The Land Use – Transport System
Urban areas are characterized by social, cultural, and economic activities taking place at separate locations forming an activity system. Some are routine activities, because they occur regularly and are thus predictable, such as commuting and shopping. There are also activities that tend to be irregular and shaped by lifestyle (e.g. sports and leisure) or by specific needs (e.g. healthcare). Such activities are usually related to the mobility of passengers. In addition, there are production activities that are related to manufacturing and distribution, whose linkages may be local, regional, or global. Such activities are usually associated with the mobility of freight. Since activities have a different location, their separation is a generator of movements of passengers and freight, which are supported by transportation. Therefore, transportation and land use are interrelated because of the locational and interactional nature of urban activities.
Most economic, social, or cultural activities imply a multitude of functions, such as production, consumption, and distribution. The urban land use is a highly heterogeneous space, and this heterogeneity is in part shaped by the transport system. There is a hierarchy in the distribution of urban activities where central areas have emerged because of economic (management and retail), political (seats of government), institutional (universities), or cultural factors (religious institutions). Central areas have a high level of spatial accumulation, and the corresponding land uses, such as retail. In contrast, peripheral areas have lower levels of accumulation corresponding to residential and warehousing areas.
The preferences of individuals, institutions, and firms have an imprint on land use in terms of their locational choice. The representation of this imprint requires a typology of land use, which can be formal or functional:
Formal land use representations are concerned with qualitative attributes of space such as its form, pattern, and aspect and are descriptive in nature.

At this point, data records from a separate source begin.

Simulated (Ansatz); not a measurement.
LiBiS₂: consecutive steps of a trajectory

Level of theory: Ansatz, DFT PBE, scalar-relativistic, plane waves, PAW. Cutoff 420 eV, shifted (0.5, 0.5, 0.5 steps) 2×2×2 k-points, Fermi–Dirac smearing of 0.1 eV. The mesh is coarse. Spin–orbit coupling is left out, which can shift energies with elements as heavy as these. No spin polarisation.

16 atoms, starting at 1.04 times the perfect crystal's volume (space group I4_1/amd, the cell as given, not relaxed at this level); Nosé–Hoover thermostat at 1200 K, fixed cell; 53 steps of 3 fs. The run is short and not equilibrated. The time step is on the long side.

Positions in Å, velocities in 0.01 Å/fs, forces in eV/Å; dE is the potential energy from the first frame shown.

Functional land use representations are concerned with the economic nature of activities such as production, consumption, residence, and transport, and are mainly a socioeconomic description of space.
At the global level, cities consume about 3% of the total landmass. Although the land use composition can vary considerably depending on the function of a city, residential land use is the most common, occupying between 65 and 75% of the footprint of a city. Commercial and industrial land uses occupy 5-15% and 15-25% of the footprint, respectively. There are also variations in the built-up areas that are commonly a function of density, level of automobile use, and planning practices. In automobile-dependent cities, 35 to 50% to land-use footprint is accounted for by roads and parking lots. Within a parking lot, about 40% of the surface is devoted to parking vehicles, while the remaining 60% is for circulation and access to individual parking spaces. These variations are the outcome of a combination of factors that reflect the unique geography, history, economy, and planning of each city.
Land use, both informal and functional representations, implies a set of relationships with other land uses. For instance, commercial land use involves relationships with its suppliers and customers. While relationships with suppliers will dominantly be related to the mobility of freight, relationships with customers would also include the mobility of people. Thus, a level of accessibility to both systems of circulation must be present for a functional transportation/land use system. Since each type of land use has its own specific mobility requirements, transportation is a factor of activity location.
Within an urban system, each activity occupies a suitable, but not necessarily optimal location, from which it derives rent. Transportation and land use interactions mostly consider the retroactive relationships between activities, which are land use related, and accessibility, which is transportation-related. These relationships have often been described as a classic “chicken-and-egg” problem since it is difficult to identify the cause of change; do transportation changes precede land-use changes or vice-versa? There is a scale effect at play in this relationship as large infrastructure projects tend to precede and trigger land-use changes. In contrast, small scale transportation projects tend to complement the existing land use pattern. Further, the expansion of urban land use takes place over various circumstances such as infilling (near the city center) or sprawl (far from the city center) and where transportation plays a different role in each case. For infilling, the value of land becomes high enough to justify developments despite potential congestion, while for sprawl, accessibility has improved enough to justify developments.
Urban transportation aims at supporting transport demands generated by the diversity of urban activities in a diversity of urban contexts. A key for understanding urban entities thus lies in the analysis of patterns and processes of the transport – land use system since the same processes may result in a different outcome. This system is highly complex and involves several relationships between the transport system, spatial interactions, and land use:
· Transport system. The transport infrastructures and modes that support the mobility of passengers and freight. It generally expresses the level of accessibility.
· Spatial interactions. The nature, extent, origins, and destinations of the urban mobility of passengers and freight. They take into consideration the attributes of the transport system as well as the land use factors that are generating and attracting movements.
· Land use. The level of spatial accumulation of activities and their associated levels of mobility requirements. Land use is commonly linked with demographic and economic attributes.
A conundrum concerns the difficulties of linking a specific transportation mode with specific land use patterns. While public transit systems tend to be associated with higher densities of residential and commercial activities and highways with lower densities, the multiplicity of modes available in urban areas, including freight distribution, conveys an unclear and complex relationship. Further, land use is commonly subject to zoning restrictions in terms of the type of activities that can be built as well as their density. Therefore, land use dynamics are influenced by planning restrictions and the urban governance structure.